Runners love to keep count. Whether it's miles per week, minutes per day, laps per session, or seconds trimmed off each race, those who relentlessly go the distance juggle more numbers in their heads than an inside trader avoiding a paper trail. Having kept obsessive catalogs of such statistics for most of my life now, I sometimes wonder if my mind wouldn’t be better applied to a profession in the financial sector…I also often consider that I have undiagnosed OCD.
Still, one can have too much of a good thing. Logging excessive miles can lead to exhaustion, injury and ennui.
This is where cross training comes in handy.
Supplementing your running regiment with a secondary workout is a great way to take your training to the next level without subjecting your joints to the pounding pressure from amassing more miles. It is also a great way to master a new skill, expand your social circle, balance your overall fitness, and keep things fresh.
I watched my race times drop considerably and felt a few chronic aches fade away when I began experimenting with cross training a few years back. Here is a list of alternate activities that I found to be the most beneficial, as well as enjoyable. I have rated each, from my personal experience, based on the improvement felt in my running performance.
Pros: Cycling may make the most complimentary counterpoint for most runners. It allows you to travel many of the same paths as running – and more – without the weight-bearing wallop on your joints. If you would rather ride indoors, you can squeeze a high-intensity interval workout during your running recovery days in a convenient amount of time as well. Finally, biking broadens your racing horizons, offering you the option to train for seasonal duathalons and/or triathalons.
Cons: Those looking to cross train for shorter distances may not find the fierce cardio session they are looking for while navigating traffic in the city. Indoor cycling classes can be expensive…not nearly as expensive, however, as a decent racing bike. Additionally, too much cycling can overdevelop your quads and leave them tight for your weekly runs, putting you at a greater risk of hamstring pulls and knee injuries.
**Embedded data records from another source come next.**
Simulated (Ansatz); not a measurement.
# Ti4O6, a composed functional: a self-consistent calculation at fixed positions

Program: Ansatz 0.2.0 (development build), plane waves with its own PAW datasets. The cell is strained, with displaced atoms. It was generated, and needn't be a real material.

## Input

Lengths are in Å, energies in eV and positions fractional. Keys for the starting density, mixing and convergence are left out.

Suggestions: Runners looking to add a low-impact, high intensity workout to their training schedule will want to look no further than Higher Power. Not only does this studio have cycling classes, it also offers Yoga (also included in this list).
If you are looking to train for a du-, bi-, or triathalon, here are a few local clubs you can partner with for those longer rides: Semi-Tough Cycling Club, New Orleans Bicycle Club, Crescent City Cyclists, New Orleans Metro Area Mountain Bike Association.
Finally, your cycle routine need not be a structured practice. Make riding your bike part of your daily travel plan. My policy has always been to never drive somewhere if I can bike instead.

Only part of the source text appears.